I'm sure this question has cropped up on Patrick.net from time to time, but a cursory search through the archives just now shed little light on the subject for me. I've done some research both locally and online, but wanted to tap the veritable brain trust here on Patrick.net for some input/advice/abuse, etc.

I never thought I would consider building, and only decided to look into this option after two years of picking over the fancifully priced inventory here in central Austin (thanks, California!). Housing stock here consists of either former grad student flops, 2/1 granny shacks with tottering carports or overgrown, hyper-average 70's suburban SFHs in either as-is condition or with that cheap Ikea neo-modern Madmen treatment I can't stand. Flipping is also red hot here, so I'm competing with that crowd as well, which makes buying a lot and building (either now or in a year or two) more attractive. What's more, most of these homes are outfitted in various ways that are totally superfluous to any of my basic needs, so I'd be paying a premium for fixtures I'd only end up ripping out. I need a rectilinear box with space for my tools and my collections. I don't even want a dishwasher. I work from home, so I require a place that is conducive to the workspace/live space dynamic, but without the fabulousness of LOFT style living.

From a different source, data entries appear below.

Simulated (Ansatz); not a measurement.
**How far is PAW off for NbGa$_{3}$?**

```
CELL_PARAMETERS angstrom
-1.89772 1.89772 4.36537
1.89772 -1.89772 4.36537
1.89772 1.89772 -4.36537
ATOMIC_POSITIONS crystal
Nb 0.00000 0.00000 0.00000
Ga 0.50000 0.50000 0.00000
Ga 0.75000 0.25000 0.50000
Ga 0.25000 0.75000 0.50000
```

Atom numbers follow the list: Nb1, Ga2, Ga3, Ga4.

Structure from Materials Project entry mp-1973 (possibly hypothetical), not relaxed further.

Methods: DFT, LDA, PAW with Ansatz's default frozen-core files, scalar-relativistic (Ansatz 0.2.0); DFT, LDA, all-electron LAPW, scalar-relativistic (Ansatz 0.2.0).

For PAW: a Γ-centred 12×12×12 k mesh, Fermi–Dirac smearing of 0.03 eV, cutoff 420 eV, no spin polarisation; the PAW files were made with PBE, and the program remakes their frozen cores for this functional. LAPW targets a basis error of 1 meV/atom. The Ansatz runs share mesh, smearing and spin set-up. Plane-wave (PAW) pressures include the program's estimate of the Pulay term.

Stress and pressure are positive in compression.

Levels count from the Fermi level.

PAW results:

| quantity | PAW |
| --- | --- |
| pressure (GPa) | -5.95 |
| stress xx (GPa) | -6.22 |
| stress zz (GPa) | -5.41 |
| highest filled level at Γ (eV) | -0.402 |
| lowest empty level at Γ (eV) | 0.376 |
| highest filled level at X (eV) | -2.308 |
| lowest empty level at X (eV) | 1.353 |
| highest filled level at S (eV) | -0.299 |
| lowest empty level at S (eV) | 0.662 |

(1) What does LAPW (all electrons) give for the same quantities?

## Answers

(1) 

I recently found a half acre lot for sale, centrally located at a not-insane and very-nearly-decent price, along with a builder with excellent references and decent prices ($70-100 sq ft). For the price of the lot and the ballpark figure the builder furnished me with, a finished home (minus permits/soil tests/land clearing/grading) would come in well under, or, worst case, right AT what a comparative existing structure in the same area would cost me to buy. The only snag is that it's a sloping lot and whatever I might choose to build there would be hanging off a bluff.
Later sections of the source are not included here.